Stanford Convolution Neural Network - SummerBigData/MattRepo GitHub Wiki
This exercise was done similar to the one involving the STL-10 subset of images, but now we are using the MNIST data set. This means instead of having images in RGB we just have greyscale, simplifying our sparse autoencoder and convolution. First we set up a function that gave use 10k (15, 15) patches from random MNIST digit images that would be used in our sparse autoencoder. We chose (15, 15) to avoid having any patches that showed only white space. In our sparse autoencoder we ran multiple tests with different lambda values with a hidden layer of size 100, here are what some of the max activations looked like.
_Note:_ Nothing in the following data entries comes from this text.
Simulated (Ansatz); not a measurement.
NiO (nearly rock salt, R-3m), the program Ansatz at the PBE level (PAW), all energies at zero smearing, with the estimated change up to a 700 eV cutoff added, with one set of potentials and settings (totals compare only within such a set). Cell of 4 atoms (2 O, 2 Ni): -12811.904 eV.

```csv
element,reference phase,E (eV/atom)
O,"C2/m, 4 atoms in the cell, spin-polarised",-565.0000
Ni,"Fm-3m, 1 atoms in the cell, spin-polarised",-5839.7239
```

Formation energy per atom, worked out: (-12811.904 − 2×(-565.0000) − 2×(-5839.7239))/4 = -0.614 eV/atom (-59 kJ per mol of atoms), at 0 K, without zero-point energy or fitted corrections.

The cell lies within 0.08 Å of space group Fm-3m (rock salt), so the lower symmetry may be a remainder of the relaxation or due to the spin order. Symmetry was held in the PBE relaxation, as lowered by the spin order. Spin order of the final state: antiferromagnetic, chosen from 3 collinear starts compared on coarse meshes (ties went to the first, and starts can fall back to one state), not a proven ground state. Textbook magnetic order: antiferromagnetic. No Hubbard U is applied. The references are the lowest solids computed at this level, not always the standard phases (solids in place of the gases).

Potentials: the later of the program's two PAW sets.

The image on the bottom right was with Suren's parameters. The max activations are less grainy and look more like pen strokes, so we chose those parameters to work with. We then went on to convolving and pooling (mean pooling) the features that were learned from these patches with the full 60k training set and 10k test set. The final size would be (2, 2) features for both the training and test set. We chose to reduce the size of the features to (2, 2) since (7, 7) was too large and when trying to reshape with this size we ran into memory problems (had 16gb allocated). We ran our softmax classifier with different hidden layer sizes to see what the best size would be when training on our pooled features. The hidden layer was computed using logistic regression while the output layer used softmax regression. Here are the different accuracies.
We chose to use a hidden layer size of 100 since that gave us the best results and tried different lambda values on it. Here are the average accuracies.
A lambda of 1e-5 gave us the best average accuracy. Here are the individual accuracies for each digit with this value of lambda.
Instructions
Since we didn't follow the instructions given in the exercise here are the steps we took to complete this exercise.
- Extracted 10k (15, 15) patches from random images in the MNIST dataset.
- Ran the patches through our sparse autoencoder using a hidden layer size of 100 (Code was set up in a previous exercise). The best values we used were Lambda = 1e-3, Beta = 0.5, Rho = 0.05.
-
Loaded the features into a python code that would call a function for convolution and a function for pooling (Code was done in a previous exercise with the STL-10 images). Main differences are having a 100 hidden layer size instead of 400, grabbing the MNIST data instead of STL-10 images, and not dealing with whitening or subtracting the mean off of anything.
-
Numbers 5 and 6 were done in batches of 20 features until all 100 were convolved and pooled.
-
Convolved features. The code from STL-10 to MNIST is different. You do not need to do any whitening or mean subtracting and you can remove the for loop used for the three different colors since the MNIST dataset is greyscale.
-
Pooled features (Used the same code from previous exercise on STL-10). Dimension of our pooling region was 7, so after pooling our features were (2, 2).
-
Used softmax classifier (Done in previous STL-10 exercise). Main difference is obtaining MNIST data instead of STL-10 data. Optimal lambda value was 1e-5.